Europeans mark 200th anniversary of Karl Marx’s birth


BRUSSELS: People in European cities paid homage to Karl Marx on Saturday, marking the 200th anniversary of the great thinker’s birth.

In London, the Marx Memorial Library organized an international conference celebrating Marx’s work and exploring the significance of Marxism in the world today.

Speakers at the conference include John McDonnell, British Shadow Chancellor of the Exchequer. His speech subject is Marxism as a force for change today.

In the Finnish city of Pori, works of Karl Marx were read aloud at the market square.

Juha-Pekka Vaisanen, chairman of Finnish Communist Party, told the shoppers that neoliberal economic policies have decisively contributed to the “resurrection” of Marx as a popular phenomenon.

Vaisanen has been touring Finland this spring giving public readings of Karl Marx.

In his address in Pori, Vaisanen referred to Chinese leader’s suggestion that reading of Marx could become a habit.

Vaisanen underlined that Marx is not only relevant for the economists, but for everyone at a time “when the robots may snatch your job”, and “the robots do not need social security”.

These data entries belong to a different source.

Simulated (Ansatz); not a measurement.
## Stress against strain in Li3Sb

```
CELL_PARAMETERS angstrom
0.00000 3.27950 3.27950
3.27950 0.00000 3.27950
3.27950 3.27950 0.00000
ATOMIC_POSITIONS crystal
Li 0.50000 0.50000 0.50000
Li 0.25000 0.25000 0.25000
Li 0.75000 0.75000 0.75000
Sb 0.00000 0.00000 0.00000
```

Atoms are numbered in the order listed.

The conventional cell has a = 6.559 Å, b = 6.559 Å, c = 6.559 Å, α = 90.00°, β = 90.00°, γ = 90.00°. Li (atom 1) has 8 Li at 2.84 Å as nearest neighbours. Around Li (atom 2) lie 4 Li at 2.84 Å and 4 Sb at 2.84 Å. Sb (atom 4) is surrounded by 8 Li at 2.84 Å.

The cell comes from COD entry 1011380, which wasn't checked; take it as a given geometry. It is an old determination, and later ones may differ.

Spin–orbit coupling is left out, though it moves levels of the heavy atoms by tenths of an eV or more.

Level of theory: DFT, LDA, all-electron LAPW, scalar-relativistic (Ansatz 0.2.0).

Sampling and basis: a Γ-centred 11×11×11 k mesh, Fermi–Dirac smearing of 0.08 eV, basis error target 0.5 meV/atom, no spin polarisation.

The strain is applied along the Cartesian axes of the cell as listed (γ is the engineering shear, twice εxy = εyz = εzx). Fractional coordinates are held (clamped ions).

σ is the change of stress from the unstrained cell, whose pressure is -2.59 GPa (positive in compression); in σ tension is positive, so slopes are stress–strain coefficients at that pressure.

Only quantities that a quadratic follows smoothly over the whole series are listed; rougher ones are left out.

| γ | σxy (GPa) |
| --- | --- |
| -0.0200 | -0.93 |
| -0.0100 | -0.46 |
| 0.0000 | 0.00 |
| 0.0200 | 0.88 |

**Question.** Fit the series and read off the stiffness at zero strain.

Finnish Communist Party has recently published again in Finnish language parts of Das Kapital, the masterpiece of Marx. “Students told us that the books were in libraries but sold out in stores for decades,” Vaisanen said.

In the German city of Trier, a 5.5-meter-tall statue of Marx was unveiled on Saturday. The statue, created by Chinese artist Wu Weishan, is a gift from China.

Marx was born in Trier on May 5, 1818 and spent the first 17 years of his life here. He died in London in 1883.